Mr. MADISON disliked the election of the judges by the legislature, or any numerous body. Besides the danger of intrigue and partiality, many of the members were not judges of the requisite qualifications. The legislative talents, which were very different from those of a judge, commonly recommended men to the favor of legislative assemblies. It was known, too, that the accidental circumstances of presence and absence, of being a member or not a member, had a very undue influence on the appointment. On the other hand, he was not satisfied with referring the appointment to the executive. He rather inclined to give it to the senatorial branch, as numerous enough to be confided in; as not so numerous as to be governed by the motives of the other branch; and as being sufficiently stable and independent to follow their deliberate judgments. He hinted this only, and moved that the appointment by the legislature might be struck out, and a blank left, to be hereafter filled on maturer reflection. Mr. WILSON seconds it. On the question for striking out,

Massachusetts, New York, New Jersey, Pennsylvania, Delaware, Maryland, Virginia, North Carolina, Georgia, ay, 9; Connecticut, South Carolina, no, 2.92

Mr. WILSON gave notice that he should at a future day move for a reconsideration of that clause which respects "inferior tribunals."

Mr. PINCKNEY gave notice, that when the clause respecting the appointment of the judiciary should again come before the committee, he should move to restore the "appointment by the nationa! legislature."

The following clauses of the ninth resolution were agreed to, viz., "to hold their offices during good behavior, and to receive punctually, at stated times, a fixed compensation for their services, in which no increase nor diminution shall be made so as to affect the persons actually in office at the time of such increase or diminution."

The remaining clause of the ninth resolution was postponed
The tenth resolution was agreed to, viz., "that provision ought to

be made for the admission of states, lawfully arising within the limits of the United States, whether from a voluntary junction of government and territory, or otherwise, with the consent of a number of voices in the national legislature less than the whole."

The eleventh resolution for guarantying to states republican government and territory, &c., being read,

Mr. PATTERSON wished the point of representation could be decided before this clause should be considered, and moved to postpone it; which was not opposed, and agreed to, Connecticut and South Carolina only voting against it.

The twelfth resolution, for continuing Congress till a given day, and for fulfilling their engagements, produced no debate.

On the question,

Massachusetts, New York, New Jersey, Pennsylvania, Maryland, Virginia, North Carolina, South Carolina, Georgia, ay, 8; Connecticut, Delaware, no, 2. (New Jersey omitted in the printed Journal.)

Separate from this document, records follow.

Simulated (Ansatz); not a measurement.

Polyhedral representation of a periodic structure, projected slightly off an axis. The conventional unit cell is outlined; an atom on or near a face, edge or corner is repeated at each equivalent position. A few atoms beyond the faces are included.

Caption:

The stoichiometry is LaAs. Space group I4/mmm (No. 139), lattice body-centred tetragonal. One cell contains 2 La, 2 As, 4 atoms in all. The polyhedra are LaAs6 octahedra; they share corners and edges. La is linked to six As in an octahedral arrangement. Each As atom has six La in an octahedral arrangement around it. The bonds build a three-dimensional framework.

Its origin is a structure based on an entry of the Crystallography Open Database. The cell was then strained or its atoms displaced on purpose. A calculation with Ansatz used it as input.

The thirteenth resolution, to the effect that provision ought to be made for hereafter amending the system now to be established, without requiring the assent of the national legislature, being taken up,

Mr. PINCKNEY doubted the propriety or necessity of it.

Mr. GERRY favored it. The novelty and difficulty of the experiment requires periodical revision. The prospect of such a revision would also give intermediate stability to the government. Nothing had yet happened in the states where this provision existed to prove its impropriety. The proposition was postponed for further consideration, the votes being,

Massachusetts, Connecticut, New York, Pennsylvania, Delaware, Maryland, North Carolina, ay, 7; Virginia, South Carolina, Georgia, no, 3.

The fourteenth resolution, requiring oath from the state officers to support the national government, was postponed, after a short, uninteresting conversation; the votes, -

Connecticut, New Jersey, Maryland, Virginia, South Carolina, Georgia, ay, 6; New York, Pennsylvania, Delaware, North Carolina, no, 4; Massachusetts, divided.

The fifteenth resolution, for recommending conventions under appointment of the people, to ratify the new Constitution, &c., being taken up,

Mr. SHERMAN thought such a popular ratification unnecessary; the Articles of Confederation providing for changes and alterations, with the assent of Congress, and ratification of state legislatures.

Mr. MADISON thought this provision essential. The Articles of Confederation themselves were defective in this respect, resting, in many of the states, on the legislative sanction only. Hence, in conflicts between acts of the states and of Congress, especially where the former are of posterior date, and the decision is to be made by state tribunals, an uncertainty must necessarily prevail; or rather, perhaps, a certain decision in favor of the state authority. Не suggested also that, as far as the Articles of Union were to be considered as a treaty only, of a particular sort, among the governments of

independent states, the doctrine might be set up that a breach of any one article, by any of the parties, absolved the other parties from the whole obligation. For these reasons, as well as others, he thought it indispensable that the new Constitution should be ratified in the most unexceptionable form, and by the supreme authority of the people themselves.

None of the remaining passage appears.